2. It’s natural to think of productive and unproductive labor as two distinct kinds of employment, or at least as opposite poles on a well-defined continuum. Marx usually writes this way. But I don’t think this is right, or at least it becomes less valid as the division of labor becomes more extensive and as productive activity becomes more directly social and involves more coordination of activities widely separated in space and time, and more dependent on the accumulation of scientific and technical knowledge.

Today our collective productive and creative activity requires the compliance of a very large number of people, both active and passive. This post will never be read by anyone if I don’t keep on typing. It will also never be read if the various tasks aren’t performed that are required to operate the servers where this blog is hosted, my internet connection and yours, the various nodes between our computers, the utilities that supply electricity to all the above, and so on. It would not be read if someone hadn’t assembled the computers, and transported and sold them to us; and if someone hadn’t developed the required technologies, step by step as far back as you want to go. It would not be read, or at least not by anyone except me and a few friends, if various people hadn’t linked to this blog over the years, and shared it on social media; and more broadly, if the development of blogs hadn’t gotten people into the habit of reading posts like this. Also, the post won’t be read if someone breaks into my house before before I finish writing it, and steals my laptop or smashes it with a hammer.

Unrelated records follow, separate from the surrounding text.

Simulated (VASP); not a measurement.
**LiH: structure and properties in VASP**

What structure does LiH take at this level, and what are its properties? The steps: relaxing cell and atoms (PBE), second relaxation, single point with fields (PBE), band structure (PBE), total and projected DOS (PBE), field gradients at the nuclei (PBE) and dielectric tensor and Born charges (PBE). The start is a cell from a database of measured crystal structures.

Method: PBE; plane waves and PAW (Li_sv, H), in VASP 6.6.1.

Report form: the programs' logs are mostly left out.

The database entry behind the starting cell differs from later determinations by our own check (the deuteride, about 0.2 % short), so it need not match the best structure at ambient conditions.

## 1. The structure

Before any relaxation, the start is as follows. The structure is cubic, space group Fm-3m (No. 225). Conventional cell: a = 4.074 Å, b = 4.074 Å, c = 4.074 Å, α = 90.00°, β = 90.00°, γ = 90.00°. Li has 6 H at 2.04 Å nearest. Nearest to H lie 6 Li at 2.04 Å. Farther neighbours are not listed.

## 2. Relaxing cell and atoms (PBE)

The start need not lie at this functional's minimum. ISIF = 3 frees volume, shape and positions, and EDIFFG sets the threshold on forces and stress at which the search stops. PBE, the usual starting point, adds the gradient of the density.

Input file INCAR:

All of these steps are necessary to the production of a blog post. Some of them we recognize as “labor” entitled to wages, like whoever is watching the dials at Ravenswood. Some we definitely don’t, like the all-important not-stealing and not-smashing steps. And the status of some, like linking and sharing,  is being renegotiated. Again, a factory only runs if the workers choose to show up rather than stay home in bed; we reserve a share of the factory’s output to reward them for making that choice. It also only runs if passersby choose not to throw bricks through the windows; we don’t reserve any share of the output for them. But if we were going to write down the physical requirements for production to take place, the two choices would enter equivalently.

In a context where a large part of the conditions of production appear as tangible goods with physically rival uses; where the knowledge required for production was not itself produced for the market; where patterns of consumption are stable; where the division of labor is limited; where most cooperation takes the form of arms-length exchanges of goods rather than active coordination of productive activity; where production does not involve large commitments of fixed capital that are vulnerable to disruption; then the idea that there are distinct identifiable factors of production might not be too big a distortion of reality. In that context, splitting claims on the social product into shares attributable to each “factor” is not too disruptive; if anything, it can be a great catalyst for the development of productive capacities. But as the development of capitalism transforms and extends the division of labor, it becomes more and more difficult to separate out which activities that are contributing to a particular production process. So terms like productivity or productive labor lose touch with social reality.

You can find this argument in chapters 13-14 and 32 of Capital Volume 1. The brief discussion in chapter 32 is especially interesting, since Marx makes it clear that it is precisely this process that will bring capitalism to an end — not a fall in the rate of profit, which is never mentioned, nor a violent overthrow, which is explicitly rejected. But that thought will have to wait for another time.